It was like that part in a movie where they cut out all sound apart from the music and you watch the characters experience a magical moment in slow motion. It was exactly like that.
Hannah and I didn’t speak for a while as we walked and wandered on the cold, damp sand. Eventually we pointed out how we recognised certain rocks and vantage points (“I’m standing right where David Tennant was 13 years ago!”). We took epic pictures of each other, and then I just had to get a clip of the waves washing away the words “Quite right, too” written in the sand. (Cue the crying.)
It was the most gentle, magical, beautiful thing I’ve ever experienced. I spent so long just being present there, breathing in the air. It was desperately cold, but it didn’t matter that my feet felt like blocks of ice. The place had such a unique beauty that it was entirely captivating.
I still don’t know how long we spent on the beach before we noticed the tide coming in and decided, reluctantly, that we should get going. Hannah started back towards the path that had led us down to the beach while I lingered back, trying to commit every detail to memory.
Suddenly Hannah called, with a hint of panic in her voice: “I don’t see our shoes!”
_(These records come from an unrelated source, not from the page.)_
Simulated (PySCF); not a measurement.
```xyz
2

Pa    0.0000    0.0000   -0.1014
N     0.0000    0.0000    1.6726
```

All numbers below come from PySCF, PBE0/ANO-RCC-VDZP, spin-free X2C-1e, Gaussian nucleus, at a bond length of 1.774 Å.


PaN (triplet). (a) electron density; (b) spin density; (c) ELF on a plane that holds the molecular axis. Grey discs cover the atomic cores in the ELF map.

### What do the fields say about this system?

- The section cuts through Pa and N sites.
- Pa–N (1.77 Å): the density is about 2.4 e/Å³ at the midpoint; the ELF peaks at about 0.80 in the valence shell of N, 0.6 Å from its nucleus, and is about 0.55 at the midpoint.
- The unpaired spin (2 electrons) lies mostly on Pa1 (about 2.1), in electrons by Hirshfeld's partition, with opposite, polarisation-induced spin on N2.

I rushed over and saw she was right; the water had come up so far that the waves had taken our shoes! Lots of concerned thoughts flashed through my mind in an instant, like having to go all the way back to Cardiff barefoot and losing my brand new shoes.
The area was surrounded by big rocks so I rolled up my pants, got calf-deep in the water, and started looking. I quickly spotted one of Hannah’s tennis shoes floating upside down, trapped between some rocks. “Found one!” I called, starting to feel a little hopeful. I fished the shoe out and found the other one nearby. My shoes were a little harder to find, but find them I did. I still know for certain that it was a miracle from God that I found all of our shoes and was able to retrieve them!
So we had our shoes, but they were sopping wet.
We had planned to hike up the cliff on the edge of the beach, but that was before our shoes had been baptised by the Atlantic Ocean. Hannah still wanted to stick to the plan, but I, for one, was done. I had seen the beach, it had been awesome, and now my legs, feet, and shoes were drenched and I wanted to go home (well, back to the Airbnb we called home, anyway). In the end, I gave in. I could tell that Hannah had really been looking forward to the hike. And besides, how bad could it be?
The answer was bad at first, because I hate wet shoes (and soggy stuff in general) so I had to walk barefoot and avoid sheep poop as best I could. But there was this beautiful field of yellow flowers at the start of the hike, and that cheered me up a bit. Not long after, we came across a wooden door set in an ancient, crumbling wall. It seriously looked like something straight out of medieval times with its dark wood and round black iron handle. There was no sign to tell what it was. Hannah and I debated whether or not we should open it, and of course curiosity won out. We opened the door, and it led into the secret garden.
I had no idea how or why, but there was this beautiful space hidden on the way up this cliff in the middle of nowhere. It was so inexplicable that we thought maybe we’d found Narnia. The space was a lot bigger than I’d thought; there was a beautiful green field, lots of plants, and an old tower in the far corner. (Apparently Hannah’s going to get married there one day.) We felt like we had uncovered some great secret! In reality, though, it’s the remains of a deer park that belonged to Dunraven Castle. Yes, there was actually a castle on the top of the cliff overlooking the bay all the way up until 1963 when it was demolished!
We moved on after moseying around the park. When we came to a wooded area with lots of pointy rocks along the ground I had to put on my shoes, which was a big struggle (Hannah probably still thinks I’m crazy to this day). However, it didn’t take long for me to forget about how uncomfortable my shoes felt when we had some trouble figuring out where we were going. It seemed like that was becoming a theme for the trip. After a couple of wrong turns and “I guess we’ll go this way?” we made it up through the woods and came out through the ruins of Dunraven Castle.
It was an amazing sight looking out over the beach from on top of the cliff. I was instantly glad we had made the hike. After taking some more cool pictures, we started back down the cliff.
Once we got back to the bay, a big issue became apparent: the bus was due in 8 minutes, and we had to walk up the massive hill that had brought us down to the beach.
Thus began the huffing and puffing and “Come on, not much further!” We watched for the bus as we neared the top of the hill. As we finally reached the bus stop across from the pub a couple minutes late we wondered where the bus was, as we hadn’t seen it go by. Figuring it was just a little late, we were more than fine with stopping to catch our breath.
Minutes passed. The bus didn’t come.
We had no cell service, and the pub across the street wasn’t open yet. A few busses passed by that didn’t stop. I wondered what we’d do if we were stuck out there, dare I say it again, in the middle of nowhere. We worried a little bit, sat around, and tried to forget about how cold we were.
When the bus eventually came, we’d had our fill of Southerndown Beach.
Sighing with relief that we wouldn’t be trapped in Bridgend forever, we said goodbye to Dunraven Bay and hello to soggy shoes all the way back to Cardiff.
And I suppose, if it’s my last chance to say it, the end.